When a job is submitted, the Daemon writes a worker-specific config file to disk. The worker reads it at startup.

        graph LR
    GUI["GUI Form"] -->|"JSON config"| DAEMON["Daemon"]
    DAEMON -->|"write"| DISK["/var/gym_gui/trainer/configs/<br/>worker-{run_id}.json"]
    DISK -->|"read"| WORKER["Worker"]
    DAEMON -->|"env vars"| WORKER

    style GUI fill:#4a90d9,stroke:#2e5a87,color:#fff
    style DAEMON fill:#50c878,stroke:#2e8b57,color:#fff
    style WORKER fill:#ff7f50,stroke:#cc5500,color:#fff
    

Trainer config (config-{run_id}.json):

{
  "metadata": {
    "run_id": "01ARZ3NDEKTSV4RRFFQ69G5FAV",
    "run_name": "CartPole-PPO-Experiment",
    "worker": {
      "module": "cleanrl_worker.cli",
      "use_grpc": true,
      "grpc_target": "127.0.0.1:50055",
      "worker_id": "worker-001",
      "config": { "env_id": "CartPole-v1", "algo": "ppo" }
    }
  },
  "payload": {
    "resources": {
      "gpus": { "requested": 1, "mandatory": false }
    }
  }
}

Worker config (worker-{run_id}.json):

{
  "run_id": "01ARZ3NDEKTSV4RRFFQ69G5FAV",
  "worker_id": "worker-001",
  "env_id": "CartPole-v1",
  "algo": "ppo",
  "total_timesteps": 10000,
  "seed": 42,
  "extras": {
    "learning_rate": 0.0003,
    "cuda": true,
    "tensorboard_dir": "tensorboard"
  }
}

Environment variables set by the Dispatcher:

Variable

Example

Purpose

RUN_ID

01ARZ3ND...

Unique run identifier

WORKER_ID

worker-001

Worker instance ID

CUDA_VISIBLE_DEVICES

0,1

GPU allocation

GYM_GUI_FASTLANE_ONLY

1

Enable FastLane rendering

GYM_GUI_FASTLANE_SLOT

0

FastLane slot index

Telemetry Flow

Step and episode data flows from the worker process through five stages before reaching the user’s screen:

        graph TB
    W["1. Worker Process<br/>print(json, flush=True)"]
    P["2. Telemetry Proxy<br/>JsonlTailer parses stdout"]
    G["3. gRPC Stream<br/>PublishRunSteps()"]
    D["4. Daemon Ingestion<br/>SQLite persist + fan-out"]
    B["5. RunTelemetryBroadcaster<br/>per-run circular buffer (4096)"]
    H["6. TelemetryAsyncHub<br/>drain loop → Qt signals"]
    UI["7. Live Telemetry Tab<br/>render frame + chart"]

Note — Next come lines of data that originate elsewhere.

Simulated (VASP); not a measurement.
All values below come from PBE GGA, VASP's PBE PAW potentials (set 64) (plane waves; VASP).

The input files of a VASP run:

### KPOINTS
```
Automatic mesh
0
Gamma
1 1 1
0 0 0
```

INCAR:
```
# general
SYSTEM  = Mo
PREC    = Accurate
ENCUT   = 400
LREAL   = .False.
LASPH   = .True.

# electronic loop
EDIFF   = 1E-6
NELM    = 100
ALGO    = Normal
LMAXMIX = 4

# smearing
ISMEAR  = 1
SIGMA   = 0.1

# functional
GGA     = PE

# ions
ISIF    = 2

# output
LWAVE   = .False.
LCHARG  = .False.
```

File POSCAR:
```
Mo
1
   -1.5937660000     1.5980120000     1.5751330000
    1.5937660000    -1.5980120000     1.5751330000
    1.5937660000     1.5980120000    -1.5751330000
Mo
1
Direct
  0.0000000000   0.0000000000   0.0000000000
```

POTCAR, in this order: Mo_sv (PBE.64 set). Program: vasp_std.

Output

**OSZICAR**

    W --> P --> G --> D --> B --> H --> UI

    style W fill:#87ceeb,stroke:#4682b4
    style P fill:#87ceeb,stroke:#4682b4
    style G fill:#87ceeb,stroke:#4682b4
    style D fill:#87ceeb,stroke:#4682b4
    style B fill:#87ceeb,stroke:#4682b4
    style H fill:#87ceeb,stroke:#4682b4
    style UI fill:#87ceeb,stroke:#4682b4
    

Each stage adds value:

  1. Worker: produces raw training data

  2. Proxy: validates, parses, and converts to protobuf

  3. gRPC: typed, backpressure-aware transport

  4. Daemon: persists to SQLite (crash-safe, WAL mode)

  5. Broadcaster: per-client subscription queues with replay

  6. Hub: bridges async gRPC to Qt event loop

  7. UI: renders frames, updates charts, logs metrics

Storage Layout

All run artifacts are organized under /var/gym_gui/:

/var/gym_gui/
├── trainer/
│   ├── configs/
│   │   ├── config-{run_id}.json        # Full trainer config
│   │   └── worker-{run_id}.json        # Per-worker config
│   ├── runs/                           # Training run artifacts
│   │   └── {run_id}/
│   │       ├── tensorboard/            # TensorBoard logs
│   │       ├── checkpoints/            # Model checkpoints
│   │       ├── videos/                 # Recorded episodes
│   │       ├── logs/
│   │       │   ├── worker.stdout.log
│   │       │   └── worker.stderr.log
│   │       └── analytics.json          # GUI manifest
│   ├── custom_scripts/                 # Custom script run artifacts
│   │   └── {run_id}/
│   │       ├── tensorboard/            # TensorBoard logs
│   │       ├── checkpoints/            # Model checkpoints
│   │       ├── config/                 # Script-specific configs
│   │       │   ├── base_config.json
│   │       │   └── curriculum_config.json
│   │       └── logs/
│   │           ├── worker.stdout.log
│   │           └── worker.stderr.log
│   ├── evals/                          # Evaluation run artifacts (separate from training)
│   │   └── {run_id}/
│   │       ├── tensorboard/            # Evaluation TensorBoard logs
│   │       ├── videos/                 # Evaluation video captures
│   │       ├── logs/
│   │       │   ├── cleanrl.stdout.log
│   │       │   └── cleanrl.stderr.log
│   │       ├── analytics.json          # GUI manifest
│   │       └── eval_summary.json       # Evaluation results
│   ├── registry.db                     # SQLite state store
│   ├── daemon.pid                      # Daemon PID file
│   └── daemon.lock                     # Singleton lock
├── telemetry/
│   └── telemetry.sqlite                # Durable telemetry
└── logs/
    ├── gym_gui.log                     # Application log
    └── trainer_daemon.log              # Daemon log

Training runs, custom script runs, and evaluation runs are stored in separate directories. Runs launched from the CleanRL Train Form go to runs/. Runs launched via the custom script approach (e.g. curriculum training) go to custom_scripts/. CleanRL policy evaluations (extras.mode == "policy_eval") and XuanCe test-mode runs (test_mode == True) are routed to evals/. The run manager searches all three directories for cleanup and disk usage reporting.